On 1 June, Rich was on the Farallones and observed a Kentucky Warbler (5th state record). On 18 June, Paul Springer discovered a breeding plumaged Red-necked Stint at Crescent City (first state record). In the Laguna Mts., San Diego Co., Painted Redstarts bred for the first time in California history (Phil Unitt) and on 7 August the first nest of Marbled Murrelet was discovered in the Santa Cruz Mts., solving a long-standing ornithological mystery. There were also three Pyrrhuloxias that summer in Imperial Co. (CA records 3, 4, and 5), including one found by Stallcup 23 May (Brock Ranch) and one found by a new upstart, Don Roberson (18 July near Westmorland).
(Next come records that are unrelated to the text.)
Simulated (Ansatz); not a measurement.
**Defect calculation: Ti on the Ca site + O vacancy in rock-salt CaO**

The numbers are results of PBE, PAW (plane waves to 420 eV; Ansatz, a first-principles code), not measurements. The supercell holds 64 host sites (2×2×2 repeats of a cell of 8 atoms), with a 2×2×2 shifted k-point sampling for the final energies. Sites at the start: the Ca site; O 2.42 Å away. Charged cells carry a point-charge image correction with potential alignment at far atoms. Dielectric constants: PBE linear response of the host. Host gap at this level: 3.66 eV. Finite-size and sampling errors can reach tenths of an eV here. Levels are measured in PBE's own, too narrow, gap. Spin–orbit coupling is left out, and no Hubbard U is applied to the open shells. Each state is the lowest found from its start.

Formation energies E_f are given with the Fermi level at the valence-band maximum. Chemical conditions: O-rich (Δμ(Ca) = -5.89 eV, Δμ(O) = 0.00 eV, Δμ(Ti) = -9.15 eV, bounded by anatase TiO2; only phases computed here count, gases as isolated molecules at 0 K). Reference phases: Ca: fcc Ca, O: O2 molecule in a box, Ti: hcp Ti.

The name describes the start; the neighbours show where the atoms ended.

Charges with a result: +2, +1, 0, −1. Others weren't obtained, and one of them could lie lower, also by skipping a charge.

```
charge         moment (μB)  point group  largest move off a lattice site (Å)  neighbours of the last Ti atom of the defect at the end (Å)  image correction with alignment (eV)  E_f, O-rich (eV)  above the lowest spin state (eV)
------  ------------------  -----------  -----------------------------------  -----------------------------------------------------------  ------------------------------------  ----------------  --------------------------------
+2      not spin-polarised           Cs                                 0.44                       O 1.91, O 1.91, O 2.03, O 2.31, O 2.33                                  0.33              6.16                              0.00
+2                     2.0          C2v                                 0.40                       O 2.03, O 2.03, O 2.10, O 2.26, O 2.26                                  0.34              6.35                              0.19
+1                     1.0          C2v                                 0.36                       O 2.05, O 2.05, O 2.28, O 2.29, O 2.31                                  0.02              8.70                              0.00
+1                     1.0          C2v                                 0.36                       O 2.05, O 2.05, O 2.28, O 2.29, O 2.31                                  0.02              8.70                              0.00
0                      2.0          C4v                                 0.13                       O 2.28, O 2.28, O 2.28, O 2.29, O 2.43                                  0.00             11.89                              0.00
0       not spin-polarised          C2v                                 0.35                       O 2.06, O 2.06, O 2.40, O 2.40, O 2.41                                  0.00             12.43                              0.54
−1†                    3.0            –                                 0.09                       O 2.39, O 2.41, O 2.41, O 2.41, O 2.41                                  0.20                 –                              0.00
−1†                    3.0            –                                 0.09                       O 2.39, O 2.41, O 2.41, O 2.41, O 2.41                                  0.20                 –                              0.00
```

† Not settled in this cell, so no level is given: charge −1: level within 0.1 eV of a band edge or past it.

On 7 Sep, a PRBO census turned up a Curlew Sandpiper: "the next morning much of northern California gathered at the lagoon for leisurely views, and for Rich it was No. 400 for the year." That was quickly overshadowed by California's first Eurasian Dotterel on S.E. Farallon I. 12-20 Sep (Dave DeSante). Stallcup visits the Farallones later in September and "he picked up such tough California finds as Horned Puffin, Great Crested Flycatcher, Least Flycatcher, and Gray-cheeked Thrush all found and identified before they were netted and banded." The Farallones would also host 9 Connecticut and 5 Mourning Warblers that fall. Meanwhile, in southern California, Hank Brodkin found the state's first Sulphur-bellied Flycatcher at Pt. Mugu, Ventura Co., 22 Sep, the same day that Don Roberson discovered the state's first interior Connecticut Warbler at Stovepipe Wells, Death Valley.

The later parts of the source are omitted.